IT Insider: F&C Commercial Prop - the only risk is dying of boredom

The degree to which the UK property sector has been rehabilitated in investors’ eyes was neatly illustrated recently when F&C Commercial Property announced it would seek to raise £70 million from investors, equivalent to around 10% of its market cap.

The issue price has been set around the same level as the current share price so the shares will be issued at a 3% premium to asset value. The fund has been in demand for some time and the premium has been as high as 13%.

F&C Commercial Property is the lowest yielding fund in its peer group, generating an historic yield of 5.8%, 1.3% less than UK Commercial Property, for example. On that basis, you might question why there is such demand for the stock, but I think its popularity comes from being boring and safe.

In a world shaken by the credit crisis and nervous about highly leveraged vehicles, it has the lowest permitted gearing in its sub-sector (at 50% loan to value versus 65% for the majority of the peer group). Its portfolio is mostly invested in grade A, premium property, with tenants that can pay their rent and with significant exposure to central London offices, the best performing area of the UK property market in recent times.

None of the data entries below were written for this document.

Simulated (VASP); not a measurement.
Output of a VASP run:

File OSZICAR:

The leverage comprises £230 million of bonds with a fixed rate of 5.23% (their properties earn more than this so it is income enhancing). Maturity should occur in June 2015 but, if conditions are not conducive to rolling the debt at this time, they can extend this to 2017 at 0.6% over Libor.

Competitive fees

Its fees are competitive. Reset in October 2010, they are set at 0.5% on net assets (reduced to 0.25% on net cash in excess of 5% of the portfolio). There is a performance fee roughly equivalent to 20% of the excess return above 10% over the IPD index, measured on a rolling three-year basis.

Fees are capped at 0.6% of assets in any one year. This should mean that fees are a fraction of those charged on competing funds and eliminates the need to invest in more speculative assets to generate the yield.

The fee reset came about after an approach for the company, from Ignis’s UK Commercial Property Trust, was rejected by the F&C Trust’s independent shareholders. At the time, the rejection of the deal came as a great surprise to most observers.

It had been recommended by both boards and a majority of shareholders were in favour. Unfortunately for Ignis, the two largest shareholders in the F&C trust were not independent and could not participate in the vote.